Robert: “I think in the movie, Luc has a good way of doing that. It’s personal and that’s why I think it is funny, in a sense. It juxtaposes this certain extremely violent scene, when [my character] puts a guy’s head on the grill. He personalizes it.”

Dianna Agron is best known to audiences as Quinn Fabray from the TV show Glee, and you’d be forgiven for thinking that working with Pfeiffer and De Niro at such an early stage in her career is a bit like being thrown in at the deep end:

Dianna: “They’re just lovely people. I think the main thing is that everybody wants to do a good job. In order to make it believable, it involves actually speaking to each other not just in the scene - that would be quite awkward [laughs]. Although I have heard of incidences with people being asked not to talk to fellow actors, look them in the eye or not wear purple!”

Now, the more observant movie fans among you will notice that this isn’t the first time that Robert has starred in a film dealing with the FBI’s witness protection programme. In fact, De Niro’s character actually watches Goodfellas in the movie, and the actor himself and the rest of the cast watched the film in preparation for The Family.

Robert: “Well I looked at the movie and the DVD. There were things on the DVD that I hadn’t been aware of so I went through the whole film carefully and then I went through the other [bonus] stuff which turned out to be really helpful for me.”

Michelle: “We did revisit Goodfellas and it was hilarious. It’s an amazing film. We screened it [without Bob] when we were staying in Normandy.”

While in hiding Robert’s character, the notorious Giovanni Manzoni decides to pen his life story. Has Robert himself been approached about writing an autobiography?

Robert: “I have been but I haven’t really entertained it much. I understand why [some actors choose to do so] but It takes time. Once Scorsese and I were thinking about doing a book together, and we might still, I don’t know.”

And what is it about gangster movies that he keeps bringing you back to the genre, and why are movie fans so fascinated with the mafia?

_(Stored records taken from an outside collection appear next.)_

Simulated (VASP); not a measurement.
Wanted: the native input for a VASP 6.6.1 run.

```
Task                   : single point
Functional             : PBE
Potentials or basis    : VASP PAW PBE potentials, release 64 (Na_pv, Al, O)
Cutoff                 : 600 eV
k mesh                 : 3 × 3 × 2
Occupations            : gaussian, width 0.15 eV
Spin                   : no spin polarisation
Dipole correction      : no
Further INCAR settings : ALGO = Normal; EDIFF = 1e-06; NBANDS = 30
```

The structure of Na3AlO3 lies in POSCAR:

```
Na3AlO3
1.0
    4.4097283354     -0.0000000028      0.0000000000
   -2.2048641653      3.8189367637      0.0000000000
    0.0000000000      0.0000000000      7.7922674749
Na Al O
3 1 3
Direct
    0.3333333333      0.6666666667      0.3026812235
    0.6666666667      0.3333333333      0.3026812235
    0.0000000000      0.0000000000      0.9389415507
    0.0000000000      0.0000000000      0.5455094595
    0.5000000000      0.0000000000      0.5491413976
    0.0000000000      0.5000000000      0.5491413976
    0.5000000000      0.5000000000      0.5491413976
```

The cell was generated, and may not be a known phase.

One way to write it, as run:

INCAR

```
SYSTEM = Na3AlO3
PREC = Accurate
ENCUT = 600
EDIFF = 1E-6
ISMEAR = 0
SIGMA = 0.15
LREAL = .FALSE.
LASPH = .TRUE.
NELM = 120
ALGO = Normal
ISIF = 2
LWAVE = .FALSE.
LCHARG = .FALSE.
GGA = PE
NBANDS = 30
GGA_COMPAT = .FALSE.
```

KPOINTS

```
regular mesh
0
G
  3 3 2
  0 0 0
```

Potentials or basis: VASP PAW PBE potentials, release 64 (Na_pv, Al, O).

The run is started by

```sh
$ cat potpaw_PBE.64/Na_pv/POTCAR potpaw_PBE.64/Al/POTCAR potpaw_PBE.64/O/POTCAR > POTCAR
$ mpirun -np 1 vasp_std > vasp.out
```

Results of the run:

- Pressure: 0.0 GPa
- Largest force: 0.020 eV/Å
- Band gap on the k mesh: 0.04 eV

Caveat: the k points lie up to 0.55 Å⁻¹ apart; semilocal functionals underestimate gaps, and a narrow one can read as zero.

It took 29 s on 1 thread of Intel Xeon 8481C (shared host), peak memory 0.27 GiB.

Robert: “I’ll do a movie if it’s written well, it’s fun to do, and if the characters are interesting. Like I did with Luc Besson [in The Family] or Martin Scorsese, who I have another gangster film we’re going to do but it’s a very interesting one (2014’s The Irishman). I’m really looking forward to it. I guess these films fascinate people because they’re against the establishment in some ways and some ways they’re not. There are people who can write and explain better than I can why people are fascinated by them.”

Cinema goers are unlikely to give up there mob fixation in a hurry, which can only be a good thing if Hollywood keeps turning out kick-ass black comedies with all-star casts like The Family. You can check it out for yourself when it’s released on 22nd November!